The appearances caused these early Christians - Peter, James, Paul - to be firmly convinced that Christ had indeed been raised from the dead. The word for "raised," said Strahan (IB8:28 ), is in form "a monumental perfect." It denotes an act of God which is massive and permanent. This word is used seven times in this passage (15:4-20), and it resounds like the stroke of a bell. The word proclaimed that Christ is alive and reigns; as Calvin said, "reigns more for us than for himself." Christ's resurrection opened a new creation that was the fulfillment of the first creation. Jesus died on the 6th day - when God finished his creation. Jesus rested on the 7th day - when God rested. Jesus rose on the first day - the beginning of the new creation (R G Watt ExpTimes 88 [9 7]) 276). This is the monumental act that undergirds this magnificent passage.
Luke 5:1-11: This is Luke's story of the "call of the disciples." The other three gospels place this call earlier in Jesus' ministry, immediately after the arrest of John the Baptist, when Jesus withdraws into Galilee. Luke has many facets of Jesus' ministry take place before the first call of disciples. There are extensive stories of Jesus' birth; Jesus visiting in Jerusalem during a passover celebration; the preaching of the Baptist and the baptism of Jesus; his temptation and his preaching in Nazareth; his first healings and his determination to preach the good news in other cities in Galilee. Only after all this does Jesus call his first Galilean disciples.

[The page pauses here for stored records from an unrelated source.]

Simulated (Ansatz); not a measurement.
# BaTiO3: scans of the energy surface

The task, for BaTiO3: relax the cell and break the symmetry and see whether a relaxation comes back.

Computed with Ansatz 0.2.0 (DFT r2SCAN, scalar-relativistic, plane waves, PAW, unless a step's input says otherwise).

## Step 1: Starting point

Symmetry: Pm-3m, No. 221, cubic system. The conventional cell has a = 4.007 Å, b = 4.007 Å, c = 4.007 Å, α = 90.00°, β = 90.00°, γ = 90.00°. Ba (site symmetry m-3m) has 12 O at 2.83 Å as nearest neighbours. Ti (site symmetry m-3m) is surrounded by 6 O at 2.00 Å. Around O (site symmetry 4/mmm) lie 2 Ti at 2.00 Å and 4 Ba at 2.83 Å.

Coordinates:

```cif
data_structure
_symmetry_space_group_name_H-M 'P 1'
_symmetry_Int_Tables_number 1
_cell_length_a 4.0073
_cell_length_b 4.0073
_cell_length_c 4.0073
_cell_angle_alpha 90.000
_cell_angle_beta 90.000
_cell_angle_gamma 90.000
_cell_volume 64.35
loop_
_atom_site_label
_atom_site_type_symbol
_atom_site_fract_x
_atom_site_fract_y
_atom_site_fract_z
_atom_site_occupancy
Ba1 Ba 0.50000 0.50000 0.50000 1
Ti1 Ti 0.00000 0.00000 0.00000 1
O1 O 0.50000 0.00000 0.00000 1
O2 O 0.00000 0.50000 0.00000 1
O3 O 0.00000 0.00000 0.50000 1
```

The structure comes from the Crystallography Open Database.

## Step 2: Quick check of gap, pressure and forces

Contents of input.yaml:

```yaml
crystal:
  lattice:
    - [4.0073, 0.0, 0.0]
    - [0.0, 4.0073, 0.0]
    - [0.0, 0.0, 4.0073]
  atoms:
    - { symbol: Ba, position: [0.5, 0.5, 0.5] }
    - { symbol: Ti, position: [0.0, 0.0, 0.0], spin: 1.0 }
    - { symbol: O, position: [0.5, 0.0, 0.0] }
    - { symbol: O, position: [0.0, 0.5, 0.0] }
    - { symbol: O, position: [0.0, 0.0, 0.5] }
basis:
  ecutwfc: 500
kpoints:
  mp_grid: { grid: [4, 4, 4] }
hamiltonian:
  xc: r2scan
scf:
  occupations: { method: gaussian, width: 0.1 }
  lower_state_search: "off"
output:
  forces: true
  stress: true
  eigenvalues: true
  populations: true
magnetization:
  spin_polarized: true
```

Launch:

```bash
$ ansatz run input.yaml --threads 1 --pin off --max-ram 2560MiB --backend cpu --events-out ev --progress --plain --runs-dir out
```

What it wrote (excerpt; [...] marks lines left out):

The story is relatively simple. Jesus has come to the Sea of Galilee; "the lake of Gennesaret" was one of the names given to it. A large crowd has gathered around to hear the word of God. The crowd is so large and is pressing upon him so hard that Jesus got into a boat to address them. The fishermen in the boat were washing their nets after they had returned to the shore from their night's fishing. Simon was the owner of this boat. Jesus sat down - remember, "sitting" was the usual posture that teachers of the day assumed while they were addressing their audiences - and he taught the crowds. When Jesus had finished, he asked Simon to put out into deep water and put down his nets. Simon was not sure he should do it, but if Jesus asked, why not? When they did this, they caught so many fish that their nets seemed to be breaking. They signaled their partners in the other boats to come and help them. They filled both boats with the catch of fish, so that they seemed about to sink. Simon did an amazing thing. He knelt down before Jesus - the story assumes that Jesus is still in the boat - and said to him, "Depart from me, Lord, for I am a sinful man." Jesus replied, "Do not be afraid. From now on you will be catching people." The fishermen brought their boats to shore, and they - Simon and his partners, James and John, the sons of Zebedee -left everything and followed Jesus.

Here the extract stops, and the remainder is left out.